The FBI "concluded that this call alerted Bloch that his association with Gikman had been compromised," according to the Hanssen affidavit. That afternoon, they confronted Bloch at his State Department office, telling him it was time to fess up to his life as a spy. Bloch declined to do so. The FBI whipped out its best evidence: surveillance photos of meetings with Gikman and the passing of the luggage. Bloch replied that he knew Gikman as a fellow stamp collector, and that the bag had merely contained display albums stuffed with stamps.

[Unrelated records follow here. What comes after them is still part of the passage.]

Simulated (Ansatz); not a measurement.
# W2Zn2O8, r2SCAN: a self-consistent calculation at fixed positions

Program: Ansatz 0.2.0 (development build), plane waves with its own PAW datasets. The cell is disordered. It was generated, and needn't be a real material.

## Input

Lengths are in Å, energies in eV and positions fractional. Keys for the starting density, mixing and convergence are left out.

According to Bloch, the FBI then tried to bluff him, pointing to a stack of papers and claiming they had intercepted classified documents he passed to Gikman. That's not true either, Bloch insisted.
The hottest espionage case on the FBI's docket had suddenly gone cold. The investigators lacked a smoking gun to prove the spying allegations in court. During two days of questioning, the affidavit says, "Bloch denied he had engaged in espionage and ultimately declined to answer any further questions. The FBI was unable further to develop its investigation of Bloch."
In July, ABC News broke the story of the diplomat suspected of spying. What followed was a comic opera of the Washington kind--with FBI agents and reporters trailing Bloch wherever he went. An avid walker, he once led the entourage on a 22-mile trek. Bloch had little to say, other than the occasional jab at the "Fucking Bureau of Incompetents."
A federal grand jury was opened to probe Bloch's alleged crimes, but it failed to turn up anything more than circumstantial evidence. In 1990, Secretary of State James Baker fired Bloch for making "deliberate false statements or misrepresentations to the FBI," invoking a rarely used national security clause that allows the government to fire suspect employees without detailing the case against them.
Now, the FBI says, some key pieces of the Bloch puzzle have at last fallen into place. The affidavit pinpoints a date in May 1989 when Hanssen alerted the KGB that Bloch was under investigation. And it quotes a damning letter Hanssen allegedly sent to the SVR in November 2000: "Bloch was such a schnook. ... I almost hated protecting him, but then he was your friend."
Hanssen went on to speculate that Bloch would have been caught in the act of committing treason, were it not for the FBI's over-cautiousness. "If our guy sent to Paris had balls or brains, both [Bloch and Gikman] would have been dead meat. Fortunately for you he had neither. ... The French said, 'Should we take them down?' He went all wet. He'd never made a decision before, why start then. It was that close."
aving escaped arrest in Paris and indictment in Washington, Bloch might have faded into obscurity by now, were it not for the Hanssen case and other events that have thrust the bus driver back into the public eye.The shoplifting arrests, for example. Bloch had been working at Harris Teeter for less than a year when he was arrested in January 1993 for trying to take $100 worth of groceries from the store without paying. He was fired, but the charge was dropped when he agreed to pay a $60 fine and do 48 hours of community service. Then, in December 1994, Bloch walked out of a Carrboro Sav-A-Center with $21.74 worth of unbought merchandise: two pepperonis, a package of pita bread, a can of Crystal Light and two bottles of aspirin. He had little to say in court, but assured the judge that "I view this as a one-time, singular occurrence." This time the charge stuck, and Bloch received a 30-day suspended sentence and paid $100.
Through it all, Bloch kept his bus-driver job. It's one area of his life where he appears to have succeeded at achieving the anonymity he seeks. Co-workers have come to respect Bloch, and they don't pry into his scandal-laden history.
"He's a good driver, he works hard," says Mona Moore, operations superintendent for Chapel Hill Transit. "He's pretty low-key, and everybody accepts him. He just blends in well." As to the rumors about spying, Moore says, "That's all confidential, I wouldn't want to speak about that."
"That's nobody else's business, and we don't worry about it," says a Chapel Hill Transit driver who declined to give his name. "He just drives like everybody else. Felix is just Felix."
But to remain just another bus driver, Bloch will have to dodge another wave of publicity and questioning following the disclosures in the Hanssen case. So far, he says, he's been successful, ignoring the deluge of reporters' calls that have come in during the past two weeks.
"I'm sort of accustomed to people writing about me, talking about me," Bloch told The Independent. "I don't have any interest in talking off or on the record. People can write whatever they want."
He ended the two-minute interview with a paraphrase. "Greta Garbo had something to say about divulging personal details: If you do, then they're no longer personal." The secret life of Felix Bloch, it seems, will remain just that.